It would always have been advantageous to the political left in the U.S.A. but they would have ethical constraints about an outright invasion. I suppose the people to whom I now refer have similar constraints, I am not saying they are amoral or evil types (taking over a country is more or less a bad act unless you can talk yourself into believing it’s for their own good, I suppose). So the process they seem to be engaging in is to set up situations where Canadians will want to join the United States. To do that, our economy has to be crippled. When Canadians in various provinces see that the Canadian economy is now dysfunctional (already some western Canadians perceive the federal government is not on their side) they will want to maintain their former standards of living (which despite what some have posted in this thread are roughly equivalent to those in the U.S.) and will be looking at independence and statehood as possible ways of doing that. Resistance to those concepts is low in western Canada and possibly also Newfoundland which also has a lot of resources including oil and natural gas.

Absorbing a mix of liberals and conservatives similar to that in the Pac NW or New England will not serve long-term goals of the people involved so as some have suggested here, it is likely that only western Canada would be drawn in at first, but then I would guess a change of administration in DC at some future point would give conditions more conducive to allowing in Ontario and eastern Canada (and BC if not already in).

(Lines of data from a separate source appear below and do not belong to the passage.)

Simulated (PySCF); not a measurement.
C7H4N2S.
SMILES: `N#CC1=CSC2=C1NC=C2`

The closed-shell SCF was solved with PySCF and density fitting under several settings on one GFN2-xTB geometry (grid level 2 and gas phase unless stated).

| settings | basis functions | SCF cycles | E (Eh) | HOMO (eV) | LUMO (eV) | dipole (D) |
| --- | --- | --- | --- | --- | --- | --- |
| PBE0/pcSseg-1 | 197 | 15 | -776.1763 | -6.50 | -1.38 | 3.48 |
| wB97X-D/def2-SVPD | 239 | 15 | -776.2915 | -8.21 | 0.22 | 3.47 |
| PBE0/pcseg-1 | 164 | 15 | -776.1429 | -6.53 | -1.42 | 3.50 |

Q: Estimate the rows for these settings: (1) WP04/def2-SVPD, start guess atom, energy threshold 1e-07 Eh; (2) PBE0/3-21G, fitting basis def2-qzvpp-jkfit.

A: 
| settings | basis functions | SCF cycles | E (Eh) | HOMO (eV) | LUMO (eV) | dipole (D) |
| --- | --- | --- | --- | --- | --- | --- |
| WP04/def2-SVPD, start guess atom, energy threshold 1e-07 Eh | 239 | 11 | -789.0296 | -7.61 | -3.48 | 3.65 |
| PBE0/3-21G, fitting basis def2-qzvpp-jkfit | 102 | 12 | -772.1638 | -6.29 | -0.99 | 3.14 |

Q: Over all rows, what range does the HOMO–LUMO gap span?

These are of course hypotheticals. It is perhaps more likely that Canada will devolve into several independent states, some still calling themselves Canada. Or, Canada could evolve out of what is basically a shallow economic crisis at present, by replacing American markets for exports, or perhaps American consumers will continue to want the imports at higher prices — it won’t benefit us because the tariff portion will stay in the U.S.A. ... so far it appears that the automotive sector is being hurt mainly by fears of future changes after 2026, softwood lumber is being impacted by new tariffs but our government has planned to pick up the slack of lower demand by accelerating housing construction in Canada, a market that has been growing slower than demand in recent years. The response to Trump so far is that we can just weather the storm by engaging in massive public spending programs for a few years and rely on a backlash against rising prices in America to see either a change in policy, or a change in administration in 2029-32. These are potentially dangerous responses if the government of Canada is wrong and the MAGA high tariff concept settles in as permanent; massive public spending can work for a while but once Canada runs up huge defecits then the government will have to pull back.

There are potentially large markets for Canadian exports in Europe and Asia, that we have never really exploited in total because access to the U.S. market has been relatively unconstrained. Trump paints this as taking advantage, but it is a sector by sector situation, people producing lumber are not in cahoots with the high-tariff dairy product sector, and the automotive sector has evolved in a certain way through free will decisions made in Detroit (and elsewhere) based on skill and productivity. Nobody forced GM or Chrysler to employ thousands of Canadian workers in parts of their complicated schemes, they did so mostly because of quality of output considerations. Free trade agreements in the past standardized all of this and it became the status quo after 1988.

Economics tends to be a reality-driven animal and my theory is that natural economic forces will reshape the former status quo into something similar eventually; the political process will bend to the economic forces rather than vice versa. That being said, the same will apply to relations between economics and globalist green economy theories which are bound to be unworkable long-term. Canada has not totally bought into green economics like some European countries but has shifted towards them. This does not sit well in Alberta or Saskatchewan, or eastern B.C., so those regions are most likely to jump ship especially if the economy here tanks. From that observation I return to original post etc etc.


106 posted on 08/19/2025 6:17:33 AM PDT by Peter ODonnell (Don't be fooled or surprised by the new form of color revolution as ideologues try to annex Canada)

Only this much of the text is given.